Medak town is about 100km north of Hyderabad and is reached by the NH7 (now renamed NH44) and the Chegunta road, and a day trip is comfortably doable. Taxis cost around Rs 3,700 for a round trip, and there are regular buses from Hyderabad as well.
Where to stay
The Telangana State Tourism Development Corporation (TSTDC) runs a small hostelry abutting the fort — it uses the structure that used to be known as Mubarak Mahal. Haritha Heritage Hotel (from Rs 1,319; Qila Road, Arab Galli; 9948818822, 8333875695) has four rooms and a restaurant with nice views of the town. This is a comfortable stay if you want to soak in some very laidback heritage punctuated by a walk or two. The Cathedral’s Pilgrim Rest House offers bare rooms from Rs 200 onwards.
What to see & do
The Medak Cathedral is well known and draws pilgrims and tourists from all over. Its lofty proportions draw the eye from every vantage point. Its stained glass panels deserve a lot of attention. The cathedral is open daily from 7am to 6pm for public viewing and silent prayer.

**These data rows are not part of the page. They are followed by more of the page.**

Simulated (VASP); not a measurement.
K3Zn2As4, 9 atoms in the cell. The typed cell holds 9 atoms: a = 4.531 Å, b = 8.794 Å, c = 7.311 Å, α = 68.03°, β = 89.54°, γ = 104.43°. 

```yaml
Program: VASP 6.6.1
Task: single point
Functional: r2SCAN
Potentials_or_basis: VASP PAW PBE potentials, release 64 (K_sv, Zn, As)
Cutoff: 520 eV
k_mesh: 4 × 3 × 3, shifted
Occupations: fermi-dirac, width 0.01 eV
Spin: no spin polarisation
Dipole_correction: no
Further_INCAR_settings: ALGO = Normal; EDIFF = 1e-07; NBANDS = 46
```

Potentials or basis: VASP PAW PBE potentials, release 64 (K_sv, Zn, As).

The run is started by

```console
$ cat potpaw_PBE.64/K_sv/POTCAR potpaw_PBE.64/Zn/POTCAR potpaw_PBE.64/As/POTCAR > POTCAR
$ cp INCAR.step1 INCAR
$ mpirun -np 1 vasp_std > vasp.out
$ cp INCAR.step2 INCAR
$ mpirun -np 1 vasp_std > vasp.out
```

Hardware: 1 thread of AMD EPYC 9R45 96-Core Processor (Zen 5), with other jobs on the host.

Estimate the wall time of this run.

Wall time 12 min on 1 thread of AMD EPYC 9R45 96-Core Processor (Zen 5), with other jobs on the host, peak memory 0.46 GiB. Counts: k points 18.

The Medak Fort is a 12th-century erection by the Kakatiya ruler Pratap Rudra I. It was later the command outpost of the Bahmanis and the Qutb Shahis. It is remarkable for its architectural features: three grand gates that you pass through to wind up to the top. It has a few chambers and granaries still standing.
Where to eat & drink
Medak is a small town and doesn’t have too many options. However, apart from the restaurant at Haritha Heritage Hotel, you’ll find decent fare at Swagath Mess & Restaurant, opposite the Bus Depot. The food in this state tends to be spiced with a punch, so keep your cold drinks handy.